Like Bridge of Weir, Ultrafabrics supplies both McLaren and Jaguar Land Rover and has high sustainability credentials. Its fabrics are all polyurethane-based, although Ultrafabrics is introducing a new 29% bio-based product called Volar Bio and aims to include 50% sustainable or recycled raw materials into its entire portfolio by 2030. From a CO2 perspective, its published figures claim greenhouse gas emissions from manufacturing in 2019 amounted to 3.84kg of CO2 per square yard of fabric, equivalent to 4.6kg per square metre, using energy sourced from the Japanese grid.

Which raises the question: is synthetic or natural better for the environment? There doesn’t appear to be one, single answer to that question, mainly because of the lack of industry standards governing comparisons and whether they are including the entire supply chain in the same way. As Bowden points out: “You can’t compare apples with something else and you can’t just look at a number and say this is better than that.”

How else are animal products used in cars?

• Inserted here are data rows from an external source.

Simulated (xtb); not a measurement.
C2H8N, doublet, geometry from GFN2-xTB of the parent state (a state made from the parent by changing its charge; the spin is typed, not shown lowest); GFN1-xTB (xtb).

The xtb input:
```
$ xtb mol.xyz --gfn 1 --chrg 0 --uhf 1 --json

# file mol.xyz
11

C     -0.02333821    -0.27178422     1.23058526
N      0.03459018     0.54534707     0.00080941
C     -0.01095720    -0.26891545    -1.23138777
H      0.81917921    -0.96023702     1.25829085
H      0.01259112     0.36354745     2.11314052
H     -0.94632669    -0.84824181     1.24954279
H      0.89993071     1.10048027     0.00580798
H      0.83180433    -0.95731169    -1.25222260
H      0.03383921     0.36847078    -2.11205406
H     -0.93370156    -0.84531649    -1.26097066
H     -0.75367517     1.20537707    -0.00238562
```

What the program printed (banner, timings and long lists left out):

Although the focus is mainly on interior materials, animal products are used in other areas of cars too, and in some of the most unlikely places. While moving towards vegan interior materials from this year, BMW and Mini will still have animal products in them but “not visible to the customer”. Examples are: various waxy substances like gelatine used in protective coatings, lanoline used in paint, tallow (a form of animal fat) as an additive in elastomers and beeswax also used in paints. Tyre manufacturing has traditionally used stearic acid, derived from tallow, to enhance the flexibility of the rubber.